In Spring 2024 I had a student in an introductory-level math class whose accessibility needs included having screenreader-accessible documents. Most guides on creating accessible documents don’t address mathematical content nor apply to the tools used by mathematicians. Getting this to work with my LaTeX workflow took a surprising amount of time, so I wrote this document for others in a similar position.

A warning!

As expounded on below, this uses in-production LaTeX code. Within a few years this should be out of date.

Quick summary

Do the following to make your LaTeX documents play nicely with screen readers.

  1. Install the most recent version of TeX Live.
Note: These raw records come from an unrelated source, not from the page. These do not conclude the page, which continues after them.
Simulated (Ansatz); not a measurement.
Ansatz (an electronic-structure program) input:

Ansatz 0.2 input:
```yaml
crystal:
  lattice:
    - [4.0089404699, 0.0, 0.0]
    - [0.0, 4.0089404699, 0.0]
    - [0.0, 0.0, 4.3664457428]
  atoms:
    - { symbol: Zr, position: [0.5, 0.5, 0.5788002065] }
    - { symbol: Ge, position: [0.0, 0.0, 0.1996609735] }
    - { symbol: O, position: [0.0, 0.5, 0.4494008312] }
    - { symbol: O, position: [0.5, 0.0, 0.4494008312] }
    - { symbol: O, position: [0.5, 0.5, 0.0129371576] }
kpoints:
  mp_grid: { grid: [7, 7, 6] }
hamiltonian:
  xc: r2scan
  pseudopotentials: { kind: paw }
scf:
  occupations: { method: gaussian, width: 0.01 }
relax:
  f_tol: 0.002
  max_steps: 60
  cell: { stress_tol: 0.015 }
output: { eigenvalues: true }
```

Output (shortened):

  2. Add the following to the top of your .tex files:

     \DocumentMetadata{testphase={phase-III,math},pdfversion = 1.7,pdfstandard=ua-1}
     \usepackage{hyperref}
     \hypersetup{pdftitle=TITLE HERE, pdfdisplaydoctitle}
    
  3. Write your LaTeX as mostly as normal: avoid TikZ and a few other packages, add the alt={ALT TEXT} optional argument to any \includegraphic{}s.

  4. You can check that your document is accessible using Adobe Acrobat Reader.

Why does this take any work?

The short answer is that making accessible documents takes work. Much of that work has been automated, but it takes work to write the software that automates it.

The PDF file format was designed to solve the problem of having documents look the same no matter which printer is used or which computer is used to view them. The way the file format essentially works is, it consists of a bunch of info specifying “put this glyph at this location”. This visual structure is useful for this purpose, but it’s not the same as the semantic structure, how it’s actually read by a human. If you’ve ever tried to copy text from a pdf and gotten something that looks off—wrong symbols, dropped spaces, ligature issues, etc.—this is why. Your pdf didn’t have the semantic structure specified. The same problem arises with screenreaders, and so many pdf files aren’t readable by screenreaders. Compare this to html files, where tags are used to organize content based on its semantic structure and so screenreaders can straightforwardly interpret the content.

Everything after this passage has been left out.